AHS shooting victim's family forms nonprofit, hosts scholarship event
Scholarship funds to be raised during event Saturday
- The fundraiser will be held in the High Desert Room at the Sunray Park and Casino from 1 to 5 p.m. at 39 County Road 5568 east of Farmington.
- There are 26 scholarships of varying dollar amounts that graduates can apply for on Saturday.
FARMINGTON — The mother and grandmother of Casey Jordan Marquez have formed a nonprofit organization and are planning an event Saturday to raise funds for scholarships for San Juan County high school graduates.
President Wanda Johnston, Vice President Levi Bridge and member Jamie Lattin formed AZTECSTRONGSJC, and are expecting the paperwork for nonprofit status this week.

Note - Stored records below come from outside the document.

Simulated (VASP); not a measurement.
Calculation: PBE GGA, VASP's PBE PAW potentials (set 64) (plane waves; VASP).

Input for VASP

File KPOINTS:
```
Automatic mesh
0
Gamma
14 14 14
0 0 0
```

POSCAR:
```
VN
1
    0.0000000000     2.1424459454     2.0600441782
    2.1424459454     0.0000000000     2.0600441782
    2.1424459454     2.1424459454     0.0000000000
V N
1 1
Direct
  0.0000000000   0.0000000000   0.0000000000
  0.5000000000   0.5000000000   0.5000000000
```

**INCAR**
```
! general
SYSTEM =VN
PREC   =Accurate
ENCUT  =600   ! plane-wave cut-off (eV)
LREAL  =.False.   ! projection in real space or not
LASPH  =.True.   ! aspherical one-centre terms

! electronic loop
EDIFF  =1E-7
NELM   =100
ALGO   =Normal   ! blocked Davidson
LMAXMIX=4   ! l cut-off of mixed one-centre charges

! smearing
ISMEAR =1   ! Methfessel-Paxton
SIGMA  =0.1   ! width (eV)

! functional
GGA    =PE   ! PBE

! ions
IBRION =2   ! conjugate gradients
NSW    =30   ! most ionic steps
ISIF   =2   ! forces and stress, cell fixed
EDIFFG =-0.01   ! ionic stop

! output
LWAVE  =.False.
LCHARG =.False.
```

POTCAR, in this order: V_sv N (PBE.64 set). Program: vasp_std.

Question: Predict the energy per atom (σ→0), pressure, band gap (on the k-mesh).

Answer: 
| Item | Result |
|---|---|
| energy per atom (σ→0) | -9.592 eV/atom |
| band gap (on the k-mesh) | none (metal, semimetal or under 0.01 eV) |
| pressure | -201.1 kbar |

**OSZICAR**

Lattin is the mother of Marquez, one of two Aztec High School students killed on Dec. 7 during a shooting at the high school.
She said it's her goal for her daughter to make the scholarship presentation an annual event.
The fundraiser will be held in the High Desert Room at the Sunray Park and Casino from 1 to 5 p.m. at 39 County Road 5568 east of Farmington.
Lattin and Johnston invite the public to watch the horse racing and participate in a raffle at the event with a lot of prizes.
The inspiration for the event came from the New Mexico Horseman's Association, who reached out to Johnston and helped organize the event along with Sunray Park and Casino.
Johnston has been a horse trainer for about 30 years and started bringing her daughter and granddaughter to the race track when they were children.
"They knew Casey and wanted to do something for the community," Johnston said.
There are 26 scholarships of varying dollar amounts that graduates can apply for on Saturday.
Twenty of the scholarships are for any San Juan County high school student who graduated during the 2017-2018 school year.
Johnston said nonprofit projected the 20 scholarships would be worth $300 each, but that amount is expected to increase due to the response of the community.
Four $500 scholarships were provided by San Juan College for students who attend the college.
Two $500 scholarships are sponsored in Marquez's name along with Lattin's son Daniel Triston.
The number of prizes donated for the raffle has overwhelmed Lattin, who had to stop accepting items earlier this week. Johnston said the response from the community was unbelievable.
The wide range of items in the raffle include 30 bales of hay, 12 tons of gravel, a 50-person pool party at the Microtel in Aztec, a full day float trip on the San Juan River, a couple of fly-fishing trips, a house cleaning, custom knives and a camping package with a Yeti cooler and portable barbecue grill.
Graduates who wish to apply for the scholarships need to apply at the event and be present when the scholarships are awarded at the end of the event, Johnston said.